Released cases in the Ninth Circuit place strong emphasis on warning and
consideration of less drastic alternatives. See Oliva v. Sullivan, 958 F.2d 272, 274 (9th
Cir. 1992) (“In cases involving sua sponte dismissal of an action, rather than dismissal
following a noticed motion under Rule 41(b), Fed.R.Civ.P., there is a closer focus on
[the failure to consider less drastic alternatives and the lack of warning of imminent
dismissal of the case].”); Johnson v. United States Dep’t of the Treasury, 939 F.2d 820,
825 (9th Cir. 1991) (“Because dismissal is the harshest available penalty, we have long
recognized that district judges have an obligation to warn the plaintiff that dismissal is
imminent.” (quotation marks and citation omitted)); Hamilton v. Neptune Orient Lines,
Ltd., 811 F.2d 498, 500 (9th Cir. 1987) (“Our concern with the conduct of attorney and
client in this case is tempered by our consideration of other relevant factors, including
warnings and alternative sanctions. On the record before us, we cannot say that clear
warning was given.”); Mir v. Fosburg, 706 F.2d 916, 919 (9th Cir. 1983) (“Finally, the
district court did not in any way warn plaintiff that his inaction risked dismissal of his
suit.”); Tolbert v. Leighton, 623 F.2d 585, 587 (9th Cir. 1980) (“We agree that it is an
abuse of discretion to dismiss a plaintiff’s case for failure to prosecute where (1) the
only evidence of dilatoriness is his or his attorney’s failure to attend a pretrial
conference; (2) the court has not warned that failure to attend will create a risk of
dismissal; and (3) the case is still ‘young.’”). In light of these cases, we believe the
Ninth Circuit would likely agree with the Fifth Circuit that failure to heed a warning based
04-1364 7
on Rule 4(m) is not sufficient to justify dismissal with prejudice without more egregious
conduct on the part of the plaintiff.
The district court found, as part of its consideration of less drastic alternatives,
that Bowling was on notice of the potential for dismissal pursuant to Rule 41(b). This
finding was clearly erroneous. The mere pendency of a court order is insufficient to
constitute notice of impending dismissal with prejudice. In Oliva v. Sullivan, 958 F.2d
272 (9th Cir. 1992), the plaintiff failed to file his summary judgment motion in
accordance with the district court’s order, despite having sought and been granted a
modification of the original briefing order. After a year and a half of delay, the district
court dismissed the case with prejudice. In reversing the district court’s dismissal with
prejudice, the Ninth Circuit said, “Nothing in the record demonstrates that counsel was
on notice that the case would be dismissed.” Id. at 274. Because the district court’s
initial order in this case only warned of dismissal pursuant to Rule 4(m)—a dismissal
without prejudice—we are compelled to conclude that Bowling was not on notice of the
threat of dismissal with prejudice. Thus, the less drastic alternatives factor weighs
against dismissal with prejudice.
The district court held that even if the consideration of less drastic alternatives
weighed against dismissal, three factors strongly favoring dismissal are sufficient, citing
Hernandez v. City of El Monte, 138 F.3d 393, 399 (9th Cir. 1998). Although Hernandez
acknowledged this principle of Ninth Circuit law, it nonetheless held that dismissal in
that case was an abuse of discretion. Id. at 399-401. Hernandez cited Ferdik v.

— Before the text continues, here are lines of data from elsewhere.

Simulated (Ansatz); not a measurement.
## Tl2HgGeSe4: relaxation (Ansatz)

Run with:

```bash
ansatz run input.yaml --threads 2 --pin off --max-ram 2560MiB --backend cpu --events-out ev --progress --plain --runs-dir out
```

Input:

Bonzelet, 963 F.2d 1258, 1263 (9th Cir. 1992), for the proposition that three factors
strongly favoring dismissal are sufficient. In Ferdik, the Ninth Circuit affirmed, over a
04-1364 8
dissent, the district court’s dismissal of the plaintiff’s civil rights complaint with prejudice
after providing analysis of the plaintiff’s pleading failures and affording the plaintiff three
opportunities to amend, including at least three warnings that failure to amend would
result in dismissal. In concluding that the public’s interest in expeditious resolution of
litigation and the trial court’s interest in docket control strongly favored dismissal, the
court said, “This case dragged on for over a year and a half before it finally was
dismissed. During that time it consumed large amounts of the court’s valuable time that
it could have devoted to other major and serious criminal and civil cases on its docket.”
Id. at 1261. With respect to the availability of less drastic sanctions, the court said,
“Explicit discussion of alternatives is especially unnecessary in a case like this one,
where the district court actually tried alternatives before dismissing the case.” Id. at
1262.
This case is distinguishable from Ferdik. First, this case was pending less than
six months, which is less than the time specified in the district court’s local rule for
dismissal for failure to prosecute under Rule 41(b). Local Rule 41.1 (“Cases which have
had no proceedings for six (6) or more months may be dismissed by the Court for want
of prosecution.”). Second, although we will not second guess the district court’s need to
manage its docket, the district court in this case did not invest the time or endure the
disruption that the district court in Ferdik did. Finally, the district court in Ferdik warned
the plaintiff at least three times that failure to amend would result in dismissal and
allowed the plaintiff three opportunities to amend. Although the district court’s findings
that three factors favor dismissal are not clearly erroneous, those three factors cannot
be said to strongly favor dismissal in the same manner as the factors in Ferdik. To the
04-1364 9
contrary, this case is more like Oliva, where the district court issued a briefing order
requiring the plaintiff to file a summary judgment motion, which the plaintiff failed to do
for a year and a half. 958 F.2d at 273. The district court dismissed the case sua
sponte. In reversing the dismissal, the Ninth Circuit said:
Here, the public’s interest in expeditious resolution of litigation, the
court’s need to manage its docket, and the possible prejudice to the party
suffering delay all support the district court’s order of dismissal. We do not
condone the dilatory conduct of Oliva’s counsel. However, in the absence
of indications that alternative sanctions were considered and of warning to
counsel that dismissal was imminent, we cannot uphold the district court’s
sua sponte dismissal of this case. Moreover, the public policy favoring
disposition on the merits weighs against dismissal.
Id. at 274 (citations omitted). For these reasons, we conclude that the district court
abused its discretion in dismissing the case with prejudice.
III. SANCTIONS
Hasbro argues that it is entitled to attorney’s fees and expenses incurred in this
appeal under Federal Circuit Rule 47.7(1), even though it chose not to submit any
substantive argument in support of the district court’s dismissal. Because no such rule
exists, we assume that Hasbro is asserting an entitlement to attorney’s fees under
Federal Circuit Rule 47.7(a)(1). In view of our disposition of this case, we see no
reason to award Hasbro its attorney’s fees and expenses for this appeal.
IV. CONCLUSION
Because the district court abused its discretion in sua sponte dismissing
Bowling’s complaint with prejudice after his failure to respond to the district court’s show
cause order, which warned of dismissal under Rule 4(m) and not Rule 41(b), we reverse
and remand for further proceedings consistent with this opinion. Hasbro’s motion for
attorney’s fees and expenses is denied.